The security forces were said to be on the lookout for militants who were believed to be crossing into Morocco from Algeria.
And of course the Madrid train bombs, which killed almost 200 people in 2004, were the work of a Moroccan gang.
In December 2008, AQIM militants abducted the United Nations special envoy, Robert Fowler, and his assistant, Louis Guay, near Niger’s capital, Niamey. They were released in April 2009.
The group also seized four European tourists who disappeared in January 2009 along the Mali-Niger border. Two were freed in April.
The group threatened to kill one of the remaining pair – a Briton – unless a radical Islamic cleric convicted of terrorism in Jordan, Abu Qatada, was released from jail in the UK.
And in June 2009 the British government said it believed AQIM’s claims on an Islamist website that the death threat had been carried out against the British captive, Edwin Dyer.
In July 2010 AQIM said it had killed French hostage Michel Germaneau – kidnapped in northern Niger three months earlier and transferred to Mali – in revenge for the killing of seven comrades in a failed rescue raid.
In November 2011 a German was killed and three other foreigners kidnapped by AQIM in the ancient tourist city of Timbuktu in northern Mali.
The group is thought to have between 600 and 800 fighters spread throughout Algeria and Europe – and according to the independent think-tank the Council on Foreign Relations, most of its major commanders trained in Afghanistan.
Since 2004, the leader of the militants is thought to be Abou Mossab Abdelwadoud, a former university science student and infamous bomb-maker.
In 2005, deputy GSPC leader Amari Saifi was sentenced to life in prison by an Algiers court for kidnapping 32 European tourists in 2003.
The former paratrooper was captured by Chadian rebels in mysterious circumstances and passed on to Libya before standing trial in Algeria.

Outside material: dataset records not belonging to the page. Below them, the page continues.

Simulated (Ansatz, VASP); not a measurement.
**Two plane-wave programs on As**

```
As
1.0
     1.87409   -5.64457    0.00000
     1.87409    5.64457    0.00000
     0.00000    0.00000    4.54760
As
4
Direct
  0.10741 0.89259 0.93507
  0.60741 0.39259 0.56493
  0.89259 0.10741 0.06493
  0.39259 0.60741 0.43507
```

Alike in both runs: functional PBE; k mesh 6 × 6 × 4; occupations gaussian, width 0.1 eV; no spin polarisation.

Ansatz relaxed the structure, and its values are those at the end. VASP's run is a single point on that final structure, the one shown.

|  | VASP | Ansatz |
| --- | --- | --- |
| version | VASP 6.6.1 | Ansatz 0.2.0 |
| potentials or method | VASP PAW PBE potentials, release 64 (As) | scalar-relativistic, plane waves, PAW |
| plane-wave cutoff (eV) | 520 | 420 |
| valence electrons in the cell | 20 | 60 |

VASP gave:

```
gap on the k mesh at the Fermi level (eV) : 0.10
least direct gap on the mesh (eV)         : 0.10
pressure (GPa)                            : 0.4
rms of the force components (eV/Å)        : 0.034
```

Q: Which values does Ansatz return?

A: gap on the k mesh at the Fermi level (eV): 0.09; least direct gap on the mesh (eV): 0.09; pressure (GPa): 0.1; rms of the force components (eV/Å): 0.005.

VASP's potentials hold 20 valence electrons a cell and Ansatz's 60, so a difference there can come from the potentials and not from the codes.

Another leading member was Mokhtar Belmokhtar, known as “The One-Eyed”, a former soldier and infamous cigarette smuggler at the centre of the 2013 hostage drama in Algeria. He left AQIM in late 2012 after falling out with some leaders and has been involved in operations in Mali.
He organised the importation of arms for the underground network from Niger and Mali. He is wanted in Algeria on terrorism charges.